Monday, 8 April 2013

The Secret Of Skeleton Island

A post that will possibly only be of interest to fans of the Three Investigators series and/or collectors.  Please feel free to move along if you think those things don’t apply to you - see you on the next post.

Dude & I went to Leicester on Friday, as he wanted to get a specific Skylanders 3 pack (the one with Hotdog in) and I love the retro toyshop there.  He bought his stuff, had a go on the Wii U console, we had a good wander, lunch at Toast and then went into the Maynard & Bradley bookshop in Royal Arcade on the off-chance.  I looked at the horror section, Dude went looking at really expensive pictures (and found a gap where, if he put his hand through, went into the shop window - “I’m for sale!”) and then a quick look in the kids section, just in case.

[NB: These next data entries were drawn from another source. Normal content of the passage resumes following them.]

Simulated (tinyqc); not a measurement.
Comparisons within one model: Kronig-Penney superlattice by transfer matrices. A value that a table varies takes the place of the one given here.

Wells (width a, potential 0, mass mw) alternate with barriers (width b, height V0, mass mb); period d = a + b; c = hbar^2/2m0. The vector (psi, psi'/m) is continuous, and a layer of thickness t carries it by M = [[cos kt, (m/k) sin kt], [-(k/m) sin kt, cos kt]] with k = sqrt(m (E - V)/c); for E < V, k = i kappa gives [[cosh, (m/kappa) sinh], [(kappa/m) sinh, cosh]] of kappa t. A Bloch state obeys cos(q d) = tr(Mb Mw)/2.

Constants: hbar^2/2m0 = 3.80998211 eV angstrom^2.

They had a few Three Investigator books and I was flicking through them, hoping for the best and then Dude said “There’s number 6” and it was, The Secret Of Skeleton Island in all its format B glory, a bit dinked but looking good.  I pulled it out and Dude looked at me and I looked at him and I hurried to the counter and paid and when we were out in the arcade, I did a happy dance and he joined in and we yelled a bit (later on, he said “you can stop celebrating now, Dad”).

So I found a book, eh?  Wow.  In a bookshop, eh?  Who’d have thought it.  But this book means a lot more to me than simply being an edition of a long-running series, a story that I’ve read a lot since first finding it on the shelves of my junior school class in 1977.

The Three Investigators series was created by Robert Arthur, a writer of mystery and speculative fiction who was best known for The Mysterious Traveller radio series and his editing work on a whole slew of Alfred Hitchcock anthologies (for which he often contributed stories).  Since some of those were aimed at children, Arthur suggested to Walter Retan, an editor at Random House, a new children’s series that would use the Hitchcock name. The Secret of Terror Castle was published in 1964, and until his death in 1969, Arthur wrote two Three Investigator titles a year.  In 1968, in ill health, he brought Dennis Lynds - a noted mystery writer (who, in this case, used the pen-name William Arden) - into the fold to carry the series on.  Arden and M. V. (Mary) Carey did just that, taking the series past thirty books between them (they were joined by Nick West/Kin Platt for two books).

I’m a big fan of The Three Investigators series (and from 2008 to 2010 embarked upon a re-reading extravaganza of those first thirty books, the reviews from which I posted to this page) and have been since I was eight or so.  I kept the books through childhood, even though I didn’t go back to them often and into adulthood and since I bought most between 1980 and 1983, the bulk of my collection was of the Armada format B.  Since they were “my” editions, I preferred them over all others and at some point - anywhere between ten and twelve years ago - I decided that I wanted the whole series in format B (apart from the three titles that never appeared in it).  That meant a lot of browsing in 2nd hand bookshops until the Internet - and eBay - came along and I did quite well.  But number six, ah, number six eluded me.  I found it twice on eBay, once in Australia and once in the UK and on both occasions I was outbid by a massive margin.  I kept looking, sure that one day I’d find it, unsure of quite how I’d feel once I had.

On the left is the First Edition Collins hardback, published between 1968 and 1970 (my version) and on the right is the Armada Format A paperback (which I also own), published between 1970 and 1979.

The Secret Of Skeleton Island was special because it was the first book of the series I read and owned - (and could, according to some eBay entries, command up to £100 if I sold it) - and it contained a line drawing by Roger Hall, of the ghost in the story (Sally, who was so desperate to finish her last ride that she ignored warnings of a thunder storm and was struck by lightning).  My sister Tracy & I used to dare each other to look at the picture and then go upstairs on our own (I was eight, she was six) and I don’t remember being able to do it.  I showed the picture to Dude on Friday - “Yeah, that’s not so bad," was his considered response.

But I’ve done it now, my series is complete in the way I want it and there's a nice touch that it was Dude who found the missing piece.  I was so thrilled that I treated him to another Skylander!